I’m not saying we should write him off-just that he telegraphs messages that won’t play well nationally.
scottinnj
@bob h:
Also, too I think there is a very good chance Lautenberg will not run for re-election which will open the door for Cory Booker. I dont see any serious Dem opposition to Booker and he should win the Senate seat in a cakewalk in NJ. Booker has said he will decide soon if he is going to run for Gov and I think he will decide the Senate is the betterlace.
Cuppa Cabana
It’s not just about “liberals making fat jokes.” Christie really is about three cheeseburgers away from morbidly obese. When was the last time we had a fat president? That might be unfair and prejudiced and we might be a country of lipophobes (ironic, since about 2/3 of us are overweight or obese), but it’s also true that we don’t want to have a beer with a fattie.
gene108
I reserve judgement on Christie.
He’s riding on a high from actually doing his job after Sandy.
Bush, Sr. looked well nigh unbeatable after Desert Storm.
Who knows what can shake out between now and 2016, let alone 2013’s re-election campaign.
Christie’s biggest strength is the pain he’s inflicted on NJ has mostly been on the poor, so middle class folks don’t have a direct reason to loathe him.
Gindy51
@FlipYrWhig: Christie = Rex Ryan = smart Luca Brasi, no thanks. We already had Fredo (twice) and I don’t want any more Godfather characters for president.
khead
C’mon Cole. Admit it.
You like the guy because he’s gonna be the only candidate with a tire swing that fits you and/or Tunch.
HelloRochester
I love when Christie’s on Morning Ho because Mika clearly swoons. Like a woman chucking her panties at a Tom Jones concert swoons. I totally agree with JC on this one.
Alex S.
@Original Lee:
These are things I think about for fun. In my opinion, there were 3 contenders for ‘next-in-line’ after 2008: Romney, Huckabee and Palin. Huckabee could have won the nomination if he had run. He would have been a better Santorum, but he would have needed some support from big business. Palin took herself out, so it had to be Romney. However, there’s also the Bush dynasty which makes Jeb another contender. So it sort-of has to be him in 2012. But again, there is the former VP candidate, in this case Paul Ryan, and the runner-up of the primary contest, Santorum.

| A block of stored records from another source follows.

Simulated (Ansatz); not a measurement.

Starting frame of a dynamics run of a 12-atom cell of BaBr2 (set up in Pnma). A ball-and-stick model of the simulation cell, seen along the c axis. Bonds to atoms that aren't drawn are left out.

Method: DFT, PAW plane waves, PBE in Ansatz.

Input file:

It’s true that Christie does not belong here. The dynastic thinking of the Republicans is really interesting. McCain was next in line because of his 2nd place in 2000 (and because Cheney didn’t run). They also said that it was Dole’s turn in 1996 (he was VP candidate in 1976, too). George H.W. Bush was VP, and Bush II was a member of the Bush dynasty. Reagan was 2nd in 1976, became nominee in 1980 and blocked the liberal candidate, Rockefeller from running (who died just one year later, maybe his health was another reason for declining to run). And of course, Nixon was Eisenhower’s VP.
The only one who doesn’t fit in there is Goldwater whose nomination defeated the liberal GOP and whose free-market grassroots movement succeeded at keeping Nelson Rockefeller from the nomination.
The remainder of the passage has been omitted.